Trades and film industry drive student enrolments


The Christchurch rebuild and upcoming New Zealand film projects appear to be on the minds of students with applications for trades courses, digital media and animation increasing as students flock back to the Southern Institute of Technology for another year.

SIT deputy chief executive corporate Bharat Guha said the most significant increases were in the Trades faculty with 462 applications compared to 361 last year.

“That’s a huge increase,” Guha said. Automotive and mechanical engineering numbers were up as was architectural engineering.

The government’s focus on science and technology, and the Christchurch rebuild, were clearly factors and student enrolment patterns were starting to reflect this direction, Guha said.

“Students are pretty savvy now. They want to study a career where they know they will get a job.”

In Christchurch, trades courses applications had increased from 171 to 237, with project management not surprisingly being popular as a result of the rebuild, he said.

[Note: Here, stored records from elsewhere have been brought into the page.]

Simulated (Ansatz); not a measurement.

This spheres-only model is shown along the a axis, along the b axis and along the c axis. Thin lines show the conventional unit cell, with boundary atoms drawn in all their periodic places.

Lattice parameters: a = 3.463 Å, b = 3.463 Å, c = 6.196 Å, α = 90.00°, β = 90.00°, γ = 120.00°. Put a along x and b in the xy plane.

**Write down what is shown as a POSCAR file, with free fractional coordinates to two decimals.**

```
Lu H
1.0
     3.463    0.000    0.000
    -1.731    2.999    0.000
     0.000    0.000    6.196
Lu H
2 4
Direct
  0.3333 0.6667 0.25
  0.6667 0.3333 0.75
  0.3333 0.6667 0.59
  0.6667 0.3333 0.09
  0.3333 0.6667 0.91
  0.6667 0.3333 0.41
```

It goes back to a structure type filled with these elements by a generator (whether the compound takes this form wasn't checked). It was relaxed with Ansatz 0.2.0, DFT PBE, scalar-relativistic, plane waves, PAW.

The New Media, Arts and Business Faculty was also up with 768 applications compared to 734 last year, with digital media and animation showing significant increases. Guha said this could be because of SIT’s presence at the Armageddon Expo in Wellington last year. The announcement that director James Cameron would be making the next three Avatar films in New Zealand could also have influenced numbers, he said.

“People can see a lot of demand coming through.”

The Avatar deal in New Zealand commits the film’s makers to ensuring at least 90 per cent of the live action crew are New Zealanders.

On the flipside, enrolments in audio production, journalism, applied media and performing arts were down.

The Health, Humanities and Computing Faculty was sitting down at 700 applications compared to 739 last year, with several courses including environmental management, massage and sport and exercise slightly down on last year.

Enrolments for the distance learning SIT2LRN courses had also increased from 2041 last year to 2086 this year. In Queenstown, 84 applications had been received compared to 81 last year. Numbers were steady at the Gore campus with 73 applications this year, up one on 2014.

SIT’s fulltime equivalent international student numbers grew 18 per cent in 2014, from 550 to 656 and it was hoped this number would rise to about 780 this year. SIT is aiming to reach 1000 fulltime equivalent international students by 2017.

Students come from more than 30 countries, with the majority from China and India but also Thailand, Vietnam, Indonesia, Malaysia, Sri Lanka, Germany, Russia, Mauritius, Argentina and others.

Guha said it was important to remember student numbers would not be finalised until this week when course numbers were verified as students arrived.